3. Alkali metals are less dense than water so float on its surface
The police said that, like many criminals, the alkali metals believed they were better than others as they were smarter and less dense than water.
4. Alkali metals are soft and easily cut with a knife
Not wanting to inflate the alkali metal’s ego too much, the police went on to say they were soft and easily cut with a knife much like butter.
5. Alkali metals react with water to form solutions called hydroxides
After reading the police statement, the alkali metals and their robots were worried, so their solution was to go and hide in a rock side (hydroxide)

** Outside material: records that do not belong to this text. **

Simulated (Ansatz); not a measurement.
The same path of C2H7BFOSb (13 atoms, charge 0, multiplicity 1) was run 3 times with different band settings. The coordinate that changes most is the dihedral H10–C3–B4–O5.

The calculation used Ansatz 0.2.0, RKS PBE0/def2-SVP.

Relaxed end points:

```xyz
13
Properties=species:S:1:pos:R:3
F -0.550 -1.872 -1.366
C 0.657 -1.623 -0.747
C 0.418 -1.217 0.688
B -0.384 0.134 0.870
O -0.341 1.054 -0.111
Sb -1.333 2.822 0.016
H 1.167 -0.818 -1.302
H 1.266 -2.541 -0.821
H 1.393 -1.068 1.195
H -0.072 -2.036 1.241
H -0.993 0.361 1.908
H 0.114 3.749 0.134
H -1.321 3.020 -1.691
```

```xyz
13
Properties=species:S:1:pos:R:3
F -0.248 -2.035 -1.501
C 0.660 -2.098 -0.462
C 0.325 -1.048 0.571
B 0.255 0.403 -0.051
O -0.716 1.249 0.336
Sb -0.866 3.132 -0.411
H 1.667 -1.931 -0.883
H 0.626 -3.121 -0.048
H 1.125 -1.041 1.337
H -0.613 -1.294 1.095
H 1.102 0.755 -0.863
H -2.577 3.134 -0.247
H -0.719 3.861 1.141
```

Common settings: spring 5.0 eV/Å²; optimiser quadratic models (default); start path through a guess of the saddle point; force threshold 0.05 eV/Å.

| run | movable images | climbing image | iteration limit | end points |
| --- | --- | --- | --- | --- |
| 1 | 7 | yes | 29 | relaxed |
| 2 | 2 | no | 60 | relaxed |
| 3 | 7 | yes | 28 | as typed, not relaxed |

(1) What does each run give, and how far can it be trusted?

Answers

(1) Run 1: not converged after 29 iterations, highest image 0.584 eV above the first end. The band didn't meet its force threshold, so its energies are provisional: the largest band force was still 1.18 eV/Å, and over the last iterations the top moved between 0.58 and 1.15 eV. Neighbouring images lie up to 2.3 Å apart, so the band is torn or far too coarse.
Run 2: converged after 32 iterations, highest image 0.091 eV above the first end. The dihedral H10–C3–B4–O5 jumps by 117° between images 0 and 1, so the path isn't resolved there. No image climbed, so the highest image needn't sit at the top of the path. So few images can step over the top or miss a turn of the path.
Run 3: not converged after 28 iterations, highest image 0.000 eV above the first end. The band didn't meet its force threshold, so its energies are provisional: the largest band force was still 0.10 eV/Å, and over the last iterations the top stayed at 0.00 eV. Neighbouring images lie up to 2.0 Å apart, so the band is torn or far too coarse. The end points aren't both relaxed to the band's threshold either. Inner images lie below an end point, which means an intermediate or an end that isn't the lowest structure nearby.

Potassium + water → potassium hydroxide + hydrogen
2K + 2H2O → 2KOH + H2
Sodium + water → sodium hydroxide + hydrogen
2Na + 2H2O → 2NaOH + H2
Lithium + water → lithium hydroxide + hydrogen
2Li + 2H2O → 2LiOH + H2
6. Alkali metals have low melting points
However, this plan didn’t work as the alkali metals and their robot sidekicks soon began to melt under the heat from the police search.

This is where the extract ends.